Huge lags on the client

Hi, sometimes huge lags happen on the client. We are trying to investigate the issue. Sometimes our Photon server sends a packet and a client receives it in more than 1 second. Usually round trip time between the server and the client is 200 ms. So we would like understand a packet is in the client's incoming queue or the server's outgoing queue. Do we have a way to do it? The server is Windows Server 2012 R2 x64 (4.0.29.11263). The client is Windows 7 and it uses Photon Unity SDK (4.1.1.2).

Comments

  • hi, @nlisun
    you may use wireshark to sniff packets and see whether it was recived or not.

    could you also describe case when you see this issue?

    best,
    ilya
  • Thanks for quick answer!

    The server uses UDP protocol. Usually 5-20 peers are connected to the server. Each peer sends/receives 10 packets per second (this is maximum). The packets are sent by unreliable channel of the server and have a size about 90 - 800 bytes.

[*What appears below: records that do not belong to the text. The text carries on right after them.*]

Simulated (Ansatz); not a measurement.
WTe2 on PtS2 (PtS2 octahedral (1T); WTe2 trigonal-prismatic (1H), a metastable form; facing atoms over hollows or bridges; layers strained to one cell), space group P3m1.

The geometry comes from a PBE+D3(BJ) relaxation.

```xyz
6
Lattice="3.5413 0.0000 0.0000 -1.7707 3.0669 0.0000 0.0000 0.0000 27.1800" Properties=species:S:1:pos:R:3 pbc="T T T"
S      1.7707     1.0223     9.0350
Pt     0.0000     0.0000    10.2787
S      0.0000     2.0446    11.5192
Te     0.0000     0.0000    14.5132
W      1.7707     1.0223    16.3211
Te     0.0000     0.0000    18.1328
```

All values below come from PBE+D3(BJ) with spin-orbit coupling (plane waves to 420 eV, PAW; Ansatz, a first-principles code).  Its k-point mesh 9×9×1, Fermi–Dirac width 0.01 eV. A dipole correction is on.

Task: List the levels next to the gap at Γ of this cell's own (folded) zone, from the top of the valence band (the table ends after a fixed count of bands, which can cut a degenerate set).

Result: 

    Sniffers are good but they don't give us information about network packets.
  • using sniffer on server and clients you may see what packets was send to client and compare when they were recived.

    you are using UNRELIABLE protocol. this means that photon does not try to resend if it did not get acknolegements from client. and as you know UDP may even lose your packet.
    this does not sound like photon issue.

    best,
    ilya
  • @nlisun we have discussed a little what is going on with your project. it looks like some packets are sent reliable in your case. because when you send big packets they are fragmented and sent REliably. our current implementation of unreliable supports only sequenced transmission. so, if transmission takes more then 1 second this packet should be discarded with your current packets per second amount.

    another issue can reside on client side. it may happen that you do not call peer.Service often enough. may be there is a spikes on client. then you will not be able to get anything too

    best,
    ilya
  • @chvetsov What size of the packet is big? Could you please write more information how Photon works on low level? It will very help us to understand what we should do. Does SendParameters.Flush influence on sending time and packets fragmentation?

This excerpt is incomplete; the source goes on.